734, 403 S.E.2d 751 (1991). In Cook v. Heck's Inc., 176 W.Va. 368, 342 S.E.2d 453
(1986), this Court decided that the presumption of at-will employment could be altered
by the provisions of an employee handbook in certain circumstances. "An employee
handbook may form the basis of a unilateral contract if there is a definite promise therein
by the employer not to discharge covered employees except for specified reasons." Id.,
Syl. Pt. 6. If the handbook contains a definite promise of job security, that promise is
seen as an offer for a unilateral contract. By continuing to work in reasonable reliance on
the job security promised by the handbook, the employee accepts that offer, and the law
implies a contract. See id. at 374, 342 S.E.2d at 459.
In syllabus point two of Williams v. Precision Coil, Inc., 194 W.Va. 52, 459 S.E.2d 329 (1995), a case that also addressed the existence of an implied contract based on an employee handbook, this Court focused on the propriety of granting summary judgment in such cases:
Summary judgment is appropriate if, from the totality of the evidence presented, the record could not lead a rational trier of fact to find for the nonmoving party, such as where the nonmoving party has failed to make a sufficient showing on an essential element of the case that it has the burden to prove.
The determination of whether the employee handbook contains a definite promise of continued employment sufficient to support reasonable reliance on that promise by the employee, and his continuing to work on account of that reliance, must be made in the context of the facts and circumstances of a given case. For this reason, we said in Cook that the existence of a contract generally is a question of fact for the jury. 176 W. Va. at 372, 342 S.E.2d at 457.

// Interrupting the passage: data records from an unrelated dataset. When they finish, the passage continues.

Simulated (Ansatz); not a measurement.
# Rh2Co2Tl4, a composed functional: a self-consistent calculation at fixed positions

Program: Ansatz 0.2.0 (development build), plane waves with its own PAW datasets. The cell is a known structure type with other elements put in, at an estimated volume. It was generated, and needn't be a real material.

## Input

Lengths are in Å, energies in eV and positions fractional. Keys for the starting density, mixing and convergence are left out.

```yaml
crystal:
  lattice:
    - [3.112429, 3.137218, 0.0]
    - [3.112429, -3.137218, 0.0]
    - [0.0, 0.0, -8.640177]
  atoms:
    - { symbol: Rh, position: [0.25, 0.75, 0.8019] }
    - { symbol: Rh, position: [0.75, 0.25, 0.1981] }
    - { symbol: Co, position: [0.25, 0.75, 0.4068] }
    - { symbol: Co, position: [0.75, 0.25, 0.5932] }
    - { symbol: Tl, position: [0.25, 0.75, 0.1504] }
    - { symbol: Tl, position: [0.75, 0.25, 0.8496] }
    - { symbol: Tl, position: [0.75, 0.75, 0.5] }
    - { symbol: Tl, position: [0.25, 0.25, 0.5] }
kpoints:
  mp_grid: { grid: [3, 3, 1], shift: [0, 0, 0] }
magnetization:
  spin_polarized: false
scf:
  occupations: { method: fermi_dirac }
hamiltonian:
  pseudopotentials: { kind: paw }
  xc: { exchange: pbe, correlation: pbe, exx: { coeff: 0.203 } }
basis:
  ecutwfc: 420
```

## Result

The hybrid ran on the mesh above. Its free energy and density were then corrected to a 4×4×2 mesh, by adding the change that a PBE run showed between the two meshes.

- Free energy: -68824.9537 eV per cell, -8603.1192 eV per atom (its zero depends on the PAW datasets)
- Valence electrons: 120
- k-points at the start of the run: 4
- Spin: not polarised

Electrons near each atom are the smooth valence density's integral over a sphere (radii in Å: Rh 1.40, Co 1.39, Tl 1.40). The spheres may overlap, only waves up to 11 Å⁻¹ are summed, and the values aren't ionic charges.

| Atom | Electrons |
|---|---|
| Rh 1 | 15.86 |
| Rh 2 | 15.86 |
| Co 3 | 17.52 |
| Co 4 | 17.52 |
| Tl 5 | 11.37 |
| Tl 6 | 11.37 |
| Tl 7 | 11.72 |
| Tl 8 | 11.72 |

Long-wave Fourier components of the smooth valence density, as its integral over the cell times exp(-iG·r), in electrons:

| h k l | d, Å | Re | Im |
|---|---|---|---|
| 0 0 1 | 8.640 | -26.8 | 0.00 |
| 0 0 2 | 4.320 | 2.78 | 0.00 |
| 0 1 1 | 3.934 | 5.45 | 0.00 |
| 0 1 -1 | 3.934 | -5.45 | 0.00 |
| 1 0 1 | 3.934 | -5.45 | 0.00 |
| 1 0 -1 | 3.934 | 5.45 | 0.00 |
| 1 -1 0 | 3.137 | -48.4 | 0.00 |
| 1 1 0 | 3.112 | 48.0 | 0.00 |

We concluded in our original opinion that the provisions in the employee
handbook in this case could not lead a rational trier of fact to find that it contained a
definite promise of continued employment. On reconsideration, we believe that the
existence of a contract, the effectiveness of the disclaimer, and whether the Respondents
had grounds for immediate termination under the handbook provisions
should be decided
by the jury, based on the totality of the evidence. Upon further consideration we also
conclude that exhaustion of administrative remedies was not required, because further
pursuit of Eaton's administrative remedies would have been fruitless. See McCarthy v. Madigan, 503 U.S. 140, 148, (1992). For the reasons set out herein, we reverse the
judgment of the circuit court.
Footnote: 1 The Honorable Arthur M. Recht resigned as Justice of the West Virginia Supreme Court of Appeals effective October 15, 1996. The Honorable Gaston Caperton, Governor of the State of West Virginia, appointed him Judge of the First Judicial Circuit on that same date. Pursuant to an administrative order entered by this Court on October 15, 1996, Judge Recht was assigned to sit as a member of the West Virginia Supreme Court of Appeals commencing October 15, 1996 and continuing until further order of this Court.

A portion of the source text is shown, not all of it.